RUSSIA AND THE CRISIS IN SYRIA: A COMMENT.
"This week, as the Arab League urged Mr Assad to hand power to a national unity government, Moscow said it would sell Syria 36 fighter jets for $550m. Russia’s staunch support of Mr Assad is driven partly by a determination to avoid a repeat of what happened in Libya, when Moscow abstained from a UN resolution imposing a no-fly zone that contributed to the demise of Muammer Gaddafi, the country’s ruler.
The result was a diplomatic and commercial fiasco for Russia, with the new Libyan government vowing to punish Russian, and Chinese, companies for their government’s support of the former regime.
But the Kremlin said its mistake was not that it backed the wrong horse in Gaddafi – rather that it did not back him hard enough. This time they mean to defend their man.
Dmitry Medvedev, the Russian president, who made the decision to abstain in the UN vote on Libya in March, was heavily criticised when Nato warplanes went on the offensive and the operation, originally designed to protect civilians, became “a classic regime change scenario”, according to Fedor Lukyanov, editor of Russia in Global Affairs, a Moscow- based foreign policy journal.
“The decision to abstain is widely seen in Russia as a mistake. No one wants to put themselves in that position again,” he said.
Veto-wielding Russia has quashed any similar attempt to get a UN resolution on Syria, and seems certain to do so again, despite Arab League pressure.
“From the standpoint of strategy, it doesn’t seem to me that military intervention would be a successful step,” Mikhail Margelov, presidential envoy to Africa, who has been the Kremlin’s point man in Middle East diplomacy, told Russian television. “ISyria today needs additional efforts in order to get a dialogue started.”

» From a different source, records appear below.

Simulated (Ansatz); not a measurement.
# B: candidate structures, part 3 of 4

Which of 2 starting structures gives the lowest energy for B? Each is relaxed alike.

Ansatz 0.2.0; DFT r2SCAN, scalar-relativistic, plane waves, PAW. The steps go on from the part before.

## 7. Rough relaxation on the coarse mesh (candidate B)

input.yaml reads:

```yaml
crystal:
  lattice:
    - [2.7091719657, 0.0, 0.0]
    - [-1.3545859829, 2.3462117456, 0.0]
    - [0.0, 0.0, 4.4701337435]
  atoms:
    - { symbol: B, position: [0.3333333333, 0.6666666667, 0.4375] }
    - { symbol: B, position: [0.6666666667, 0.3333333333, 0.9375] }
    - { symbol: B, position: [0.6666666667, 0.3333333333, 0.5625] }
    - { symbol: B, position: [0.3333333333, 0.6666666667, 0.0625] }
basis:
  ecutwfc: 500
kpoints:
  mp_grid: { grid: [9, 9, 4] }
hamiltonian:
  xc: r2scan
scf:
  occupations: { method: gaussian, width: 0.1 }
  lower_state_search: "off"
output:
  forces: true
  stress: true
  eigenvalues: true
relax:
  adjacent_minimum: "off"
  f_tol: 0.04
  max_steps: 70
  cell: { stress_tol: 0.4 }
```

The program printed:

In an attempt to pre-empt talk of armed intervention, Mr Margelov said the Arab League’s measures were working. “Monitors are a stabilising factor in Syria,” he insisted, despite Tuesday’s withdrawal of monitors from Gulf Co-operation Council nations from the league’s mission to Syria.
Russian analysts also believe the west is naive in allowing itself to be drawn into yet another Arab revolution with unclear consequences. “The Russian side doesn’t buy the argument about a popular uprising,” Mr Lukyanov said. “Instead, the Syrian crisis is seen as a geopolitical battle between the Sunni Arab monarchies and Iran [for whom Syria is an important ally],” he added.
“The western idea to crush every dictatorship and open a Pandora’s box across the Middle East is just madness,” said Sergei Markov, deputy director of the Plekhanov Economic Academy in Moscow and former member of parliament, who accused US and its Nato allies of “deception” in their imposition of a no-fly zone in Libya.
Russia’s decision once again to back what seems like a lost cause may be rooted in its past. Mr Assad is one of Russia’s last allies in the Middle East: Hafez, his father, was a long-time Soviet client and the relationship has been passed down a generation.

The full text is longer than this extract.